A CUNNING plan is afoot in South Otago this week.
TV comedy series Blackadder captivated audiences around the world during the 1980s with its blend of slapstick and sharp-witted historical comedy — laced with frills of poignancy.
Now South Otago Theatrical Society is bringing the show’s third series to life with a production of the stage version of the Regency-set palace romp.
Director Selena Aitken-Boyle said the show, written by Richard Curtis and Ben Elton, promised to be a raucous night out packed with classic bad-taste gags and laughter aplenty.
‘‘We’ve got an amazing group of actors attracted by the quality of the writing and humour in this play, and who are doing it full justice.
‘‘As always, we’re backed by our unrivalled wardrobe and backstage team, so we’re looking forward to truly putting on a show to remember.’’
It will run from November 18-26.
She said the society had previously staged Blackadder II, which had enjoyed a sell-out run.
‘‘Interest is high again, as everyone knows Blackadder and what it delivers for a great night out, so we’d encourage people to get in before it’s too late.’’
Blackadder the Third is set during the Georgian period, and sees lead character Edmund Blackadder serve as butler to the Prince Regent.

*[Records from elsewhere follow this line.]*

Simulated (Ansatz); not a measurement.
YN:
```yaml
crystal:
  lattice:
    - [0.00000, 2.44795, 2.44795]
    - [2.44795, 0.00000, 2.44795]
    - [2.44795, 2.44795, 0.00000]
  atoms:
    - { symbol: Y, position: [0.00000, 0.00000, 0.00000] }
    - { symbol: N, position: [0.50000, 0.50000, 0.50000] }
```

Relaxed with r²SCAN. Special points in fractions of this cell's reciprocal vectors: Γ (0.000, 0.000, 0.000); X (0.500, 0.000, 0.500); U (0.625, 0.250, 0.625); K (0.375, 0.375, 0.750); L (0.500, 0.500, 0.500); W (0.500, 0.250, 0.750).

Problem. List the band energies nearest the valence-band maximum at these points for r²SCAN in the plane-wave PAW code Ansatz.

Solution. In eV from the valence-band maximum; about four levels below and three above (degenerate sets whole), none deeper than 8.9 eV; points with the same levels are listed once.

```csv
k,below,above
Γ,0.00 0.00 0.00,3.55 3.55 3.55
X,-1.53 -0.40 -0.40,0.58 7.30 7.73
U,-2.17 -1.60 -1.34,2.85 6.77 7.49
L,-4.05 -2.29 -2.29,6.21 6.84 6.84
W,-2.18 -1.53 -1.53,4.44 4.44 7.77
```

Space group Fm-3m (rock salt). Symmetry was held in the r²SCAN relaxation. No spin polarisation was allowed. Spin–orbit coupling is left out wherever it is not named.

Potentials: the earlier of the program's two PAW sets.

As always, the wily Blackadder, played by Nick Brook, is accompanied in his misadventures by perennial sidekick and dogsbody Baldrick, brought to life by Fraser McAtamney.
Warwick Taylor provides madcap humour as the outrageous and frequently unhinged Prince Regent, George.
Brook said he was just 13 when the original series came out, which he remembered fondly.
‘‘I think for those of our generation, there’s a little of Blackadder in all of us.
‘‘We still love it because of the licence he has to say what he really feels, and make us laugh at the same time,’’ he said.
‘‘There have been a lot of lines to learn, stuffed with simile and innuendo, but any actor would be delighted to land the role of Blackadder.
‘‘You might say I’m as happy as a squirrel, with plenty of nuts in his sack.’’
Evening performances at 7.30pm on November 18, 19, 24, 25 and 26 are accompanied by dessert. Tickets $40, and $35 concession.
A single matinee performance will also be staged, at 2.30pm on November 20, at $30/$25.